The recent post about the SATs reminded me of a parallel I've long noticed in sports: the less prominent the role of the referee, judges, and coaches, the fairer the sport.

One of the things that always appealed to me most about swimming and track was that the ultimate arbitrator in both sports was the stopwatch, an instrument immune from human bias.

In too many sports, coach favoritism plays a role. If you play Little League baseball, will the coach allow you to pitch, or might he find some lame justification to put his best friend's son in that position instead? Will you be allowed to gain valuable experience at first base, or will the coach play favorites there as well? The same sort of dynamic can come into play in virtually every team sport. With a sport like swimming, where one kid's best 100 yard freestyle is a 49.7 and the other kid's is a 50.6, it's harder for the coach to justify not putting the faster kid on the 400 freestyle relay. 

Likewise, in a sport whose outcome is a matter of judging, like figure skating, gymnastics, and diving, there's a lot of room for bias. I cannot recall a single Summer or Winter Olympics during the Cold War when there wasn't some sort of complaint lobbied against one or both sides for their judges' blatantly lopsided scores. And in every large social situation you can name -- and any large sporting event qualifies as such -- there are always all sorts of mini-Cold Wars going on. In swimming and track, neither love for communism nor capitalism ever influenced the electronic timing systems one bit.

Any contact sport which which requires a referee who may or may not see a foul committed, is ripe for abuse. He who plays dirtiest wins. Somehow that never made any sport more appealing to me.

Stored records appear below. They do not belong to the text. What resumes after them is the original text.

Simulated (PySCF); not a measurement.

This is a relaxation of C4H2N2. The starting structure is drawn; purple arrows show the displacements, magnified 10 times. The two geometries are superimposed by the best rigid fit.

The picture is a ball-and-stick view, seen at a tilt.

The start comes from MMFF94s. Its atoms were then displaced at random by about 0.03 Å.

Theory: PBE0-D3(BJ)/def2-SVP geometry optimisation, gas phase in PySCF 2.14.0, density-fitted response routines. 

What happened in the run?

Of course, with the advent of performance-enhancing drugs, even swimming and track are no longer as pure as they once were. I frequently see athletes in both sports who are obviously doping and not getting caught. I've even seen it in the masters versions of both sports, which is really pathetic.

It stinks, but I'd still rather participate in and follow a sport in which biased coaches, judges, and referees play less of a role.